As yet another school year starts, law schools would do well to remember what they do. And to know what a law school does, you have to know what lawyers do.
Of course, lawyers do many things. They serve as justices, judges, magistrates, referees, arbitrators, mediators, case evaluators, and negotiators, all to resolve disputes. They serve as attorneys general, solicitors general, judge advocates general, district attorneys, prosecutors, public defenders, military lawyers, county counsel, agency counsel, and municipal lawyers, all related to government work. They serve as plaintiff’s lawyers, trial lawyers, litigators, insurance-defense counsel, public-interest lawyers, family lawyers, divorce lawyers, probate counsel, guardian ad litem, trustee, and conservator, all trying civil disputes.
Lawyers also serve as chief legal officer, general counsel, senior counsel, associate counsel, corporate counsel, in-house counsel, and retained counsel, all doing corporate work. They serve as estate planners, business planners, bond lawyers, tax lawyers, patent lawyers, labor lawyers, entertainment lawyers, and sports lawyers, all doing transactional work.

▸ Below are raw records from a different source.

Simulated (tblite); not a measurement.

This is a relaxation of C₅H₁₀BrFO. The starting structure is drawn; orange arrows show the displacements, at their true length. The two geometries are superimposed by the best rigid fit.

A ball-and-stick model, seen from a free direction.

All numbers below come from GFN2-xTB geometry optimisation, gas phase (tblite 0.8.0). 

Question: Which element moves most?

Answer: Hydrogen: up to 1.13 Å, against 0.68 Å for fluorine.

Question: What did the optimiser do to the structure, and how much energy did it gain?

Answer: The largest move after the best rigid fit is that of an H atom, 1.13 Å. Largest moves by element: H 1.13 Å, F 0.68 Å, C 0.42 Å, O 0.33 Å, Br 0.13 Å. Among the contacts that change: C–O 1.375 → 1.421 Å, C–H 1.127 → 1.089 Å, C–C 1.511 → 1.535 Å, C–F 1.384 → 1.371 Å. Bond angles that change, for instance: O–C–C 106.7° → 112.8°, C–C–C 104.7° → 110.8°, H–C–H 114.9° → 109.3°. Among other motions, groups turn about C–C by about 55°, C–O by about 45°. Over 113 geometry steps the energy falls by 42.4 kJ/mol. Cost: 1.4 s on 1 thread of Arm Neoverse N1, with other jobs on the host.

Lawyers also serve as presidents, governors, legislators, chiefs of staff, lobbyists, policymakers, board chairs, chief executive officers, chief operating officers, business owners, financial advisors, real estate agents, securities brokers, title company officers, nonprofit executive directors, university presidents, law professors, business professors, and sports agents, general managers, managers, and coaches. And they serve in many other ways.
Yet at root, what all lawyers do is try to make the world work. What all lawyers have in common is the will and skill to improve our common lot.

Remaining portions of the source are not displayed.